JuliaGeo / NetCDF.jl

NetCDF support for the julia programming language
http://juliageo.org/NetCDF.jl/
MIT License
115 stars 28 forks source link

Reading data along chunked dimension does not scale linearly with amount of data #116

Open ali-ramadhan opened 4 years ago

ali-ramadhan commented 4 years ago

Super cool work on integrating DiskArrays.jl with NetCDF.jl! Looking forward to ditching xarray in favor of a pure Julia solution.

@visr helped me get up and running but we noticed that grabbing 2x as much data seems to take ~4x longer whereas I expected it to scale linearly. I am unfortunately interested in grabbing data along the dimension with chunk size 1...

julia> using NetCDF

julia> ds = NetCDF.open("/home/alir/cnhlab004/bsose_i122/bsose_i122_2013to2017_1day_Theta.nc", "THETA")
Disk Array with size 2160 x 588 x 52 x 1826

julia> NetCDF.getchunksize(ds)
(2160, 588, 19, 1)

julia> @time ds[100, 200, :, 300]
  0.012066 seconds (48 allocations: 2.500 KiB)

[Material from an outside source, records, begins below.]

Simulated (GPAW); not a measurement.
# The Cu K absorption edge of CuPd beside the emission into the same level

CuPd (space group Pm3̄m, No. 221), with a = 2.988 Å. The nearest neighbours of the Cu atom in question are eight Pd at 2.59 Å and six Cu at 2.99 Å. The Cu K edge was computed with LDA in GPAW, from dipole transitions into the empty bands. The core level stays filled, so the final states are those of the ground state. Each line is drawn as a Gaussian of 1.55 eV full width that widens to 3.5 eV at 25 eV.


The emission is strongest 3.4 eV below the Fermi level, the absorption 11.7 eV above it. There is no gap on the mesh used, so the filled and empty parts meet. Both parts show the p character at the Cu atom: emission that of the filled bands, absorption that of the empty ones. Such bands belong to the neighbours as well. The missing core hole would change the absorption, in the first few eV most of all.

julia> @time ds[100, 200, :, 320:330]
  0.010111 seconds (55 allocations: 4.750 KiB)

julia> @time ds[100, 200, :, 300:400]
  5.256234 seconds (56 allocations: 23.016 KiB)

julia> @time ds[100, 200, :, 600:800]
 19.074392 seconds (56 allocations: 43.328 KiB)
visr commented 4 years ago

It's great to have an example of such a large NetCDF. At this moment I cannot tell if this time is spent in the NetCDF C library or in the Julia wrapper code. Though I think running the slower calls under a profiler should be able to give that information.

meggart commented 4 years ago

I agree with @visr it is hard to say where the time is spent. Please note also that the NetCDF C library does some internal caching, so I guess your 3rd call was profiting from the previous reads. I found it very difficult to debug these kinds of problems. Ideally you would restart your Julia session after every data access to make sure NetCDF did not cache anything, but then you include precompilation in your timings...

bjarthur commented 7 months ago

i cannot reproduce with my dataset which is of similar size but only three dimensions. @ali-ramadhan is this still a problem for you?